252: Your Marketing Strategy is BROKEN—Here’s Why You’re Not Getting Results with Joe Hughes

Spray-and-Pray Is Killing Your ROI

If you’re throwing money into marketing without a clear plan — and hoping something sticks — you’re not alone. Joseph Hughes sees it every day. As the founder of Contractor Dynamics, a marketing training company for roofers, Joe’s mission is to help contractors take control of their marketing, measure results, and build repeatable systems.

In this episode, Joe and Jim unpack why most roofing companies aren’t getting the ROI they expect from marketing and what to do about it.


From Marketing Chaos to Clarity

The biggest issue Joe sees? Roofing contractors don’t know what’s working — or worse, they don’t even know what they’re spending. Between yard signs, SEO, swag, Google ads, and more, it’s easy to lose track.

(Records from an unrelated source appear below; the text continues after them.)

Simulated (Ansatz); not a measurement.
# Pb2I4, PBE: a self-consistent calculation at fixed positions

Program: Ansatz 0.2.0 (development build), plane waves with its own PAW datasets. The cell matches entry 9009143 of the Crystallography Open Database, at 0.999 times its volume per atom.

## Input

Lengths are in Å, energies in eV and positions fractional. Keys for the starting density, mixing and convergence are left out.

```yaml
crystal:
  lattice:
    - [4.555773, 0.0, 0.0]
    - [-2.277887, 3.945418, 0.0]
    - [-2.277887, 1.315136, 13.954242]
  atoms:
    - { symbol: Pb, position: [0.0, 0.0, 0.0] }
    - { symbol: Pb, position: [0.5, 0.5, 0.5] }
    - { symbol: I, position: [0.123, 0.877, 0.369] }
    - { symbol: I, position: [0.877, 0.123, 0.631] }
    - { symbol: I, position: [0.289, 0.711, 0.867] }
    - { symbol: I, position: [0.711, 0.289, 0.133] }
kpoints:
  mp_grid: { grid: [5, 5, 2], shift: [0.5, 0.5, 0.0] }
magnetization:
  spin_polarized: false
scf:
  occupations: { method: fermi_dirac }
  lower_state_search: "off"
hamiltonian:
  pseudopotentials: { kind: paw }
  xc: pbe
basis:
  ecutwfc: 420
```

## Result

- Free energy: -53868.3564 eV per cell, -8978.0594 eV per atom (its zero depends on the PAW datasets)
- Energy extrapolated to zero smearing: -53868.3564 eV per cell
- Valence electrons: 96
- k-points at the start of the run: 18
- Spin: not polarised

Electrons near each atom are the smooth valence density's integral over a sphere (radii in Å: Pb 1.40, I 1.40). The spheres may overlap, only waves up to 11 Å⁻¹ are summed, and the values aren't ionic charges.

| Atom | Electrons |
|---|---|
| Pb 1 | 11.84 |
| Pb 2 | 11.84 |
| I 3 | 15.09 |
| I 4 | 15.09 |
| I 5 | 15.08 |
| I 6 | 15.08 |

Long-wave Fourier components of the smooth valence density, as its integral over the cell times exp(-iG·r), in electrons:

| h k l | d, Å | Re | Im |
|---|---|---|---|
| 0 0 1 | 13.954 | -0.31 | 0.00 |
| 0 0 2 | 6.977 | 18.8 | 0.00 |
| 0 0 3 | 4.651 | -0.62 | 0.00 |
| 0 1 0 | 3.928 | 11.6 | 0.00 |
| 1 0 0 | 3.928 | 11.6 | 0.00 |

“You’ve got to stop being the roofer who hires five different marketing subs and has no idea what any of them are doing.”

Joe introduces a core concept: be the general contractor of your own marketing. You don’t have to do all the work — but someone on your team needs to plan, coordinate, and verify results.


Your Marketing Team: In-House, Outsourced, or Hybrid?

Marketing shouldn’t be a mystery — and you don’t need a six-figure hire to get it under control. Joe breaks down a practical structure:

  • Start small: Hire a part-time marketing coordinator (even a trusted family member) to own the calendar, track performance, and manage vendors.
  • Grow with intention: As your business scales, hire a full-time marketing manager (typical salary range: $50–80K depending on location).
  • Stay involved: Owners don’t have to run campaigns, but they must stay engaged. Set expectations, know your numbers, and keep communication flowing.

“There is no easy button. You can’t outsource responsibility.”


Define Your Ideal Customer and Work Backward

Before you pick a platform or launch an ad, Joe says you need clarity on two things:

  1. Who is your ideal customer?
    Age, income level, home value, lifestyle, buying preferences.
  2. What’s your ideal project?
    Is it a $20,000 shingle roof with high margins? Commercial TPO installs?

Once you define those, ask: What do they need to see and believe about your company before they reach out? Then build your marketing around that.


Set a Marketing Budget (and Use It Wisely)

Most contractors either under-invest or throw cash at every shiny object. Joe suggests:

  • Maintenance Mode: 5–8% of revenue
  • Growth Mode: 10%+ if you’re scaling intentionally
  • Key Tip: Don’t just spend money — invest time in tracking and strategy

Use a mix of quantitative ROI (cost per lead, customer acquisition cost) and qualitative ROI (brand awareness, reputation, referrals) to measure success.


The Customer Acquisition Cost (CAC) to LTV Ratio

Joe teaches contractors to use a 4:1 benchmark — meaning, for every $4 in gross profit, you can afford to spend $1 on customer acquisition.

“If your gross profit on a roof is $12K, you can afford to pay up to $3K to get that job. But know your own math and track it.”

It’s not about spending the least — it’s about spending smart and reinvesting based on what’s working.


Align Your Marketing With Your Sales Team

If your sales reps aren’t following up on leads — or chasing storm work while ignoring ad leads — your marketing dollars are being wasted. Joe urges contractors to:

  • Match your lead sources to rep behavior
  • Create feedback loops between marketing and sales
  • Be honest about which reps can convert and which can’t

“Don’t build a marketing engine that feeds people who can’t close.”


You Need a Marketing Scorecard

A successful marketing strategy includes regular reporting on:

  • Cost per lead by channel (Google, Meta, LSA, etc.)
  • Cost per appointment
  • Cost per signed contract
  • Gross profit per channel

Track performance weekly and quarterly — and don’t rely on agencies to give you the full picture. Ownership starts with you.


Don’t Blame the Channel—Fix the Campaign

One campaign fails and many contractors write off an entire channel. Facebook doesn’t work! SEO is a scam! But Joe says:

“One bad Facebook ad doesn’t mean Facebook doesn’t work. Test, tweak, and learn.”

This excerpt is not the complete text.